Then I discovered the Philea Forum, and the possibility to attend it, but more than that, I discovered and applied to the Next Gen Programme. They described it in the following way: “tailored to the new generation of professionals in philanthropy so they have a unique chance to interact with leading philanthropy practitioners from Europe and around the world, and form lasting networks. Next Gens are newcomers to the sector – those either at the start of their professional careers or those who are making a career change from other sectors”.
And to be very honest, I am not European, I come from the Global South and speak English with an accent – and I`m already extremely privileged to have the chance to be in Germany, doing this fellowship. I acknowledge that. But it is often hard to break this bubble to be heard in a lot of international spaces, even in philanthropy, so a programme like that sounded like a systemic hack.
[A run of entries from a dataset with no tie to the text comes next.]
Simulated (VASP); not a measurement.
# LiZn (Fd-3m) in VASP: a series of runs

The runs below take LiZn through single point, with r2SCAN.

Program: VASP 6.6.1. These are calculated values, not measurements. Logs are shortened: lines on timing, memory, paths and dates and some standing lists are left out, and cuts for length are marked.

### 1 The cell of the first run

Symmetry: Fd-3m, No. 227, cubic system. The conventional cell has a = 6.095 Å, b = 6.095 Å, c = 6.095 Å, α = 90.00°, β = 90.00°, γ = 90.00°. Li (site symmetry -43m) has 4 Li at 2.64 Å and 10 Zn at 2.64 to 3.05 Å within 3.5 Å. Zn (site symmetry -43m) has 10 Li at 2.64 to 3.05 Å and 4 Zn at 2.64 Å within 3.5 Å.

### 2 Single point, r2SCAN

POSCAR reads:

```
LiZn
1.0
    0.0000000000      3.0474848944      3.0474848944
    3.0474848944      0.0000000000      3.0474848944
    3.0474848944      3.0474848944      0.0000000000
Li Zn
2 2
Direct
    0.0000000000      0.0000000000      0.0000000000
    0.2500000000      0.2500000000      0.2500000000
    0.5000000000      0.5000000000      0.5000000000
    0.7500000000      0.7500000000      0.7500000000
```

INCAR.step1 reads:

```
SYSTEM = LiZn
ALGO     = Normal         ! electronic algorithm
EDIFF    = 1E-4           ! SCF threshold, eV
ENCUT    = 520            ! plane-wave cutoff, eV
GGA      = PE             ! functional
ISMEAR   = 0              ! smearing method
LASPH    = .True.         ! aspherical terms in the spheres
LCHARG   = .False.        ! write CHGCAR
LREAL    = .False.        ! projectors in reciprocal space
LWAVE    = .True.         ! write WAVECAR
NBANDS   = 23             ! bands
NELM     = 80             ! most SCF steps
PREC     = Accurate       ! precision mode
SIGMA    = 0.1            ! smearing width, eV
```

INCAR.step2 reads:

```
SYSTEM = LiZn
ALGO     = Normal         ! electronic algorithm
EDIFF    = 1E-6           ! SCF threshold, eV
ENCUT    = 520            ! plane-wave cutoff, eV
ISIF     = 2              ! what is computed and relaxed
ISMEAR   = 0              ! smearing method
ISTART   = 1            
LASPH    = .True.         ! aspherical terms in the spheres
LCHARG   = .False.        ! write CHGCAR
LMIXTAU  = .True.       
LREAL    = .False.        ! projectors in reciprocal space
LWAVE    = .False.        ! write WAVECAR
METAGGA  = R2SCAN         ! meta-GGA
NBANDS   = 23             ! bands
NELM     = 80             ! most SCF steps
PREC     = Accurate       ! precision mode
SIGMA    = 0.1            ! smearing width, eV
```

And for a Brazilian “outsider” such as myself, I can say that the Philea team really take the programme mission as a serious commitment. A conference like Philea’s, with more than 750 attendees, can be scary for newcomers, and I felt exactly like this when I arrived in Barcelona in May this year.
But our Next Gen cohort was guided since the beginning. We met Philea staff to understand how we could ask for help and support and receive valuable tips on how to navigate the spaces, we shared what we were doing between ourselves and the team which accelerates ideas and connections more than anything. The cliché: “I know someone that knows someone that maybe interests you” never made more sense.
During the conference days, the Philea team organised for us to have special encounters in every lunch and dinner with senior professionals. We had the opportunity to not only chat about our own projects, but also reflect on the state of the philanthropic sector and the responsibility that each professional of the sector carries.
From the parallel sessions, I would like to highlight two of them: Child and Youth Participation in Philanthropy: Stories of Transformation and the one about Participatory Grantmaking. Both of them brought important discussions about real participation and listening, and the power imbalance that needs to be addressed in the field. We should talk more and more about power imbalances inside philanthropy and how to recognise and address them. These two panels were priceless when it came to that.
The conference lasted four days and when it ended, it was just the beginning for me. With my head full of ideas and a more nuanced view of the sector, and most important, the strong connections I made there, I was ready to start preparing for the formal interviews to my research. The conference gave me not just more knowledge and contacts, but also the confidence to approach people, and that makes all the difference.